From today’s Financial Times:
When Brendan Barber, general secretary of the Trades Union Congress, made a plea for Labour to discover a new vision and strategy last month it appeared to mark a watershed in heightened tensions between the party and the unions.
Mr Barber, the figurehead of the union movement, is well-known as a party loyalist who rarely speaks out of turn…
Derek Simpson, joint head of Unite, is another voice in the union movement now ramping up the pressure by demanding a clear sense of purpose from the Labour leadership.
There is agreement across the ideological spectrum within Labour that the party must reconnect with the electorate; they are just not entirely sure how.
Even within the unions there is a sense of “disgruntlement” with the party, according to Mr Simpson. “Lots of members will say they were Labour voters but haven’t made up their minds and don’t know who to vote for next time,” he says.

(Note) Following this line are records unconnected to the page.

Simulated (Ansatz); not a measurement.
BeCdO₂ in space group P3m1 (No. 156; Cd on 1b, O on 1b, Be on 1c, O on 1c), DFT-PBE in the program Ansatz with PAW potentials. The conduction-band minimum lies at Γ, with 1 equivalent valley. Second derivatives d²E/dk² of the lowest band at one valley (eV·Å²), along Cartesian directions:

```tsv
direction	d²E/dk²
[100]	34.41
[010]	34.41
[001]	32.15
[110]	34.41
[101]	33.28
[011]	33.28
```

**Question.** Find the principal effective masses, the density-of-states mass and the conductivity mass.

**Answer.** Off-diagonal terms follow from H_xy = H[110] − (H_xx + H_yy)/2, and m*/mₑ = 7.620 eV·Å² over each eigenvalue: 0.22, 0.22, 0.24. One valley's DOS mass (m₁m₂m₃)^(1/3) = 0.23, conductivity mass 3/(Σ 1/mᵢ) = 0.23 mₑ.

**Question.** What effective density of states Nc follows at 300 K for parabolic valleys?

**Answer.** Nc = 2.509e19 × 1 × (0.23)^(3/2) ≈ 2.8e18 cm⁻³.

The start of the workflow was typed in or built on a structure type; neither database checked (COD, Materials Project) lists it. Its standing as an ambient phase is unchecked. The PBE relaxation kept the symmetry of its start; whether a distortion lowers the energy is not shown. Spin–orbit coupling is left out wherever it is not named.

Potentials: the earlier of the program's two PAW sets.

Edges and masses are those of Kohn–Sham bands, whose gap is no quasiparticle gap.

Another Labour figure says there were always tiffs between the unions and the party that they set up just over 100 years ago. But he said the bad feeling was worsening. “It is now being felt through the grassroots, it is not a disagreement between some general secretaries and the government over a certain bill or how much money should go into the NHS. The discontent has broken out of the Westminster village and into the real world.” Union members increasingly are voting for the Liberal Democrats, British National party or even the Tories – their traditional enemy – as Labour’s star fades, he says.